Acid fracturing treatments are used to enhance gas production from tight, deep carbonate reservoirs in Saudi Arabia. The produced gas has a regional variation between 0 and 10 mol% H2S. This variation in H2S content has impacted the metallurgy of well tubulars used in these areas. Gas wells in the high H2S area are completed with low-carbon steel (L-80 and C-95); those in the low H2S area are completed with super Cr-13 tubulars.

Acid systems used to fracture these wells included: regular, emulsified, and in-situ gelled acids, all based on 28 wt% HCl. However, 15 wt% HCl – 9 wt% formic acid was used to stimulate wells completed with super Cr-13 tubing. High temperatures (275°F) encountered in deep wells, the presence of high H2S content and the use of large volumes of concentrated acids render corrosion control of tubulars a very difficult task.

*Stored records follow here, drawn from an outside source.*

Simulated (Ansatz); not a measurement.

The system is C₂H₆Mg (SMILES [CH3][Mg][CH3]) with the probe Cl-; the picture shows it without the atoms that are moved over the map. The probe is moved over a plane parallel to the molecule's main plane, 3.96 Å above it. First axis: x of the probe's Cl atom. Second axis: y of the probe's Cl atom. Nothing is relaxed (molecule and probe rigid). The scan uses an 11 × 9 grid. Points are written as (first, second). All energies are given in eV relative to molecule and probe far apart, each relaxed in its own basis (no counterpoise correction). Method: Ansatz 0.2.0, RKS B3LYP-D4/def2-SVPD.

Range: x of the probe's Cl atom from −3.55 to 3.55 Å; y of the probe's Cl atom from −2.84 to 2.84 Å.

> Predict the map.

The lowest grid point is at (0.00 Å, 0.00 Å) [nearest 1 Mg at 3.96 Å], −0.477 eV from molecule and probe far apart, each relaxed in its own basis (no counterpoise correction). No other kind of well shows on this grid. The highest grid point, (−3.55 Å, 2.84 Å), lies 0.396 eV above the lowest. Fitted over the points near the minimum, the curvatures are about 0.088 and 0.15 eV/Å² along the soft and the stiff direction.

Experiments were performed to develop a cost-effective acid system to enhance the productivity of deep gas wells, while maintaining the integrity of well tubulars. Acid fracturing treatments were monitored in the field and well flow back samples were collected following these treatments. The concentrations of key ions were measured in these samples including iron and manganese for completions with low-carbon steel tubulars and chrome, molybdenum, and nickel for completions with super Cr-13.

Analysis of flow back samples following the initial acid fracturing treatments showed that the return samples contained high concentrations of acid (up to 16 wt% HCl) and total iron (up to 20,000 mg/l). The presence of iron was a major concern during acid fracturing treatments. Modifications of the corrosion inhibitors package, increasing soaking time and over flush volume resulted in better results. Most importantly, the integrity of well tubulars was maintained. This paper discusses lab studies and application of these modifications in the field.